Calculate merges: Real time 0.330s User time 0.340s Sys time 0.000s
Perform merges: Real time 0.000s User time 0.000s Sys time 0.000s
We will go through this step by step. First, a match is found between 2L and 3R,
which would happen at minimum cutoff 8e-76. Next a match is found between contigs 5R
and 11. The clones from contig 11 are B clones, meaning they are both L and R, so the
matches are recorded for both 11L and 11R. These matches happen first at cutoff 8e-70.
Next, the merges are performed, in order of cutoff. 3R to 2L has the lowest
cutoff and is done first. Next, 11R to 5R is done (11L could equally well be chosen).
Each end of each contig can only be used once, so 5R is not allowed to be used
again; hence, the merge of 5R to 11L is ignored, as would be any other merge of
a contig to 5R.
Finally, notice the comments in parenthesis, e.g. "(Original:2L 3R)".
These tell the original contig numbers involved in the merge, whereas the numbers
in the "Merge contig" statement include all previous merges. For example, if
Ctg7L is merged to Ctg1R, and then Ctg21L is merged Ctg7R, the latter will be reported as
"Merge contig 21L to 1R (Original:21L 7R)".

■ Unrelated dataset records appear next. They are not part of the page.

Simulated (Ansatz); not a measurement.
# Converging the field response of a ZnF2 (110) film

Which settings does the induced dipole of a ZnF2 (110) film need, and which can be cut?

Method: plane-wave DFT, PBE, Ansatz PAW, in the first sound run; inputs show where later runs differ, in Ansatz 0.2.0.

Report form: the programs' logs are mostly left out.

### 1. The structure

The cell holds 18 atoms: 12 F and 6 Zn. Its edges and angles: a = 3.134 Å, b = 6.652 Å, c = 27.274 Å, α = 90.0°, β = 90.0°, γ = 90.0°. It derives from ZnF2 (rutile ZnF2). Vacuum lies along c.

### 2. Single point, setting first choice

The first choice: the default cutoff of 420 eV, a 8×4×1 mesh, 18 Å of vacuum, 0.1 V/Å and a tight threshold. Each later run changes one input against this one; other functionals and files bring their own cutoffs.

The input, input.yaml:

Looking at the project page (see below), we see that the "Qs" column has "~" signs for both
contigs which were merged. E.g., for contig 5, the column reads "~ 1". Contigs that
are automerged are simply joined with an overlap equal to the FromEnd setting, and
their CB maps are not recomputed. FPC therefore does not know how many Qs
are in those contigs, and the number reported is simply the sum of the Qs
for the contigs which went into the merge. The "~" indicates that the Q number
was obtained in this way and not by recomputing CB maps. There is good
reason not to recompute CB maps, since end-merging is frequently done at
less stringent cutoffs which could result in false-positive overlaps within
a contig, leading to a bad CB map. However, if clone order is crucial, e.g.
for selection of a minimal tiling path, then the CB map must be recomputed
if an appropriate cutoff can be found.
|